· 2 min read

Why the architect's family stood under the bridge

In Roman times, when a new bridge was tested for the first time, the architect’s family was called to stand under the bridge.

If the bridge collapsed, they would lose their family.

Scary, huh?

But it did one thing: that architect is going to work really hard to make that bridge safe.

They had skin in the game.

In our modern society we’ve built many structures to avoid this.

And it leads to a lot of problems.

Politicians get paid when they’re elected. Their marketing is more important than their actions. And the results of their actions are often only seen years after they left office—so they’re disconnected from the consequences of any bad decisions.

Doctors get paid when they solve your problem…in the short term. If you have high cholesterol, they can prescribe statins which “solves the problem” but can lead to many complications decades down the road. They’re disconnected from your true, long-term health.

Friends want you to be happy because they love you. So if you’re facing a relationship issue, they might advise you to leave that relationship. They’re unlikely to ask you to go through the very difficult process of healing that relationship—even if it would be better over the long term.

And maybe worst of all, business consultants (uh oh 😅) make fancy slide decks with recommendations, leave their client with a lot of money and are mostly immune if their advice turns out wrong.

I’m not saying you should distrust any of these people.

They have good intentions and truly want the best for you.

It’s just—the situation they’re in, influences what they believe and say. So listen to them but also consider their inherent bias.

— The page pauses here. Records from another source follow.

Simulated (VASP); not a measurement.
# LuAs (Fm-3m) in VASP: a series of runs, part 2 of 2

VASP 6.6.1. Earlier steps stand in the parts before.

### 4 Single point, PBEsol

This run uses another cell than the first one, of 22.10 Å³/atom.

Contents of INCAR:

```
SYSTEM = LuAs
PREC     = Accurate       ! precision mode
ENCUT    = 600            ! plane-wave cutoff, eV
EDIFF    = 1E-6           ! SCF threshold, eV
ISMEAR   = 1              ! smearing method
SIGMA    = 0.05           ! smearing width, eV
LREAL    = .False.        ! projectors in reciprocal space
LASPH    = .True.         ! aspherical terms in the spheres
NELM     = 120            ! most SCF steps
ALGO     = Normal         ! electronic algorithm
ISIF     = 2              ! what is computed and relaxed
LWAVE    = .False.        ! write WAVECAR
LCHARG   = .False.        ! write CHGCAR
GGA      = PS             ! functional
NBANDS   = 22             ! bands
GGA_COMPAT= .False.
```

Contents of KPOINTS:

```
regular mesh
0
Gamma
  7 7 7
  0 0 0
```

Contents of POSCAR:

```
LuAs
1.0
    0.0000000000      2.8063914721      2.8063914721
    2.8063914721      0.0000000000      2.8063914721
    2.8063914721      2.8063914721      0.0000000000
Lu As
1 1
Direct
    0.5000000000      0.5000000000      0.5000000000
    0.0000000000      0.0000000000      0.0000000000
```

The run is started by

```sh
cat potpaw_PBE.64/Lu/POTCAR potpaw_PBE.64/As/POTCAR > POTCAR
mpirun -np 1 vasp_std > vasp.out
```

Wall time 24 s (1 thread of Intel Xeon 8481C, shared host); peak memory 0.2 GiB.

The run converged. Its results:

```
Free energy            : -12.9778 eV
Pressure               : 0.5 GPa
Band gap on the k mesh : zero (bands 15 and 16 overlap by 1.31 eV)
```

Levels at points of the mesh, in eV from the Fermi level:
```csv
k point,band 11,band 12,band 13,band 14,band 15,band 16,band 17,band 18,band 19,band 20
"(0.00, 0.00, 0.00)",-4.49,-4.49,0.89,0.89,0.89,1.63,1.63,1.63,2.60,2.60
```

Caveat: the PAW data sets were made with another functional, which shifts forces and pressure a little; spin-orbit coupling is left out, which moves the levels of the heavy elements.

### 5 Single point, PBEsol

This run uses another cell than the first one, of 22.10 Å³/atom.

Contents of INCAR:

And if you’re at the wheel…

Put your skin in the game.

It’s one of the best feelings to know someone has your back. So keep someone’s back.

We win when we’re in the game shoulder-to-shoulder.

And while risking ourselves for the sake of others is scary, it’s how we create the harmony in society we’re all craving for.

“The moment we succeed is when our people say ‘us’ or ‘we’ more than ‘I’ or ‘me,’ when we see our people celebrating wins together, dining together, crying together, striving together.”